I want to install two posts to hang a hammock. For aesthetic reasons I dont
want to camber them away from one another as typically
suggested. What size steel tube would I need such that deflection is
basically non-existant with a typical 1-person weight on the hammock? (lets
say 200 lbs) The posts would be 6' above ground, 4' below ground. The
hammock would hang from the top of the posts.
I was thinking 3" diameter but I'm not sure if the minimum sidewall (1/8")
would be acceptable or if I should go thicker.
What size would be equivalent to a 6x6 wood post for this application? (ie.
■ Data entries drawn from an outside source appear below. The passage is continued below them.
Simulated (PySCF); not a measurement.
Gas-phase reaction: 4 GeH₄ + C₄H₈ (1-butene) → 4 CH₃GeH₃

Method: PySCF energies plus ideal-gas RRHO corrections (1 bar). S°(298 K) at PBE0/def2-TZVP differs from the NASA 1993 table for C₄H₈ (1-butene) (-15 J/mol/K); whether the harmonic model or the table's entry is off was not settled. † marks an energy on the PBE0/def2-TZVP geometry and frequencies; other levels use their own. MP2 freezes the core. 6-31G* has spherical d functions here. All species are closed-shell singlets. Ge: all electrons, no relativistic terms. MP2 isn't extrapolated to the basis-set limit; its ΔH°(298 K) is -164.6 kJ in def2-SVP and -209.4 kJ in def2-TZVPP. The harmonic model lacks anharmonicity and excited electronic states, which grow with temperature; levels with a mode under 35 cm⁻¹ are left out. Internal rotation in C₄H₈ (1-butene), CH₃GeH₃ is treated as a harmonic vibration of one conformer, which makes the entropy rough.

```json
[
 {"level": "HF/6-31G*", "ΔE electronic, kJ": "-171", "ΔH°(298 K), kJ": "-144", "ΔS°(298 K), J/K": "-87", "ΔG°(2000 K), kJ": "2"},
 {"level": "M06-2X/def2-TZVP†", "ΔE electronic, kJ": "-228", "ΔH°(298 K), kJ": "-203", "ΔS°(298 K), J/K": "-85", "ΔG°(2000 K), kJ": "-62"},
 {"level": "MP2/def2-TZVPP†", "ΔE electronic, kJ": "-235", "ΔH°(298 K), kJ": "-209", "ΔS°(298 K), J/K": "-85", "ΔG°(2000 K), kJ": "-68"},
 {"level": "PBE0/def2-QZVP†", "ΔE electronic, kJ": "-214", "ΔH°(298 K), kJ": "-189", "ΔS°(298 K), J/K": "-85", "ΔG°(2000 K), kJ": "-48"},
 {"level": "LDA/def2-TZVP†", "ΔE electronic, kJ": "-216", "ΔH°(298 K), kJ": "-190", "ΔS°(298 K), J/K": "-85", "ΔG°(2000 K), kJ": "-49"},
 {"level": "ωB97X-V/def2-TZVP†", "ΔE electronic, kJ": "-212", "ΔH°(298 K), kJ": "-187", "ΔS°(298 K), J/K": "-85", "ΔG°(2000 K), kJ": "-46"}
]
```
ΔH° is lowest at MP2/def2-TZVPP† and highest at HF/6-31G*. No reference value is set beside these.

primarily bending strength)
It's also going to depend a lot on whether you like a good solid sag in
the hammock or whether you like it tight as a fiddle string so there is
very little sag when the kids do a running jump on it. There are
several websites that deal with catenary sag and the tension applied at
the tie points for a given weight and sag. From there you can calculate
basic beam deflection using formulas in Machineries handbook or similar
based on your preference about how far the tops of the posts can deflect
under the weight.
I'd also probably fill the pipe with concrete. It will add a little
more strength against deflection and will make the posts seem less
"springy" if you choose a size on the low end of the strength scale.
Personally, I'd go fairly large and thick walled on the pipe as I think
it looks better (people perceive it as SOLID) and even when the rust
gremlins start taking over (rust never sleeps) there will be pleanty of
material there for a long time to keep things standing.
Thanks. I dont want any sag as a result of the posts, ideally the posts
would be completely deflection-free.
I will probably fill the pipe with concrete, and I will definitely be
setting them in the ground with concrete.
The posts will ALWAYS deflect under the load. The question is, how much
deflection is not visible to you (or you may not care if they move 1/2"
With regards to he hammock itself, as you approach zero deflection
(straight line hammock) the amount of tension on the posts will approach
infinity....there will always be some sag. The reason I bring this up
is somethwere between straight and hitting the ground in the middle is
the place you like it. If you like it to be taught, this will apply a
huge force on the posts (ignoring post deflection at this point). If
you can tolerate a foot or two of center bow, the forces will be better.
Everyone's different on this and cutting the bow in half applies 4
times the force on the end of the post so it does matter a lot.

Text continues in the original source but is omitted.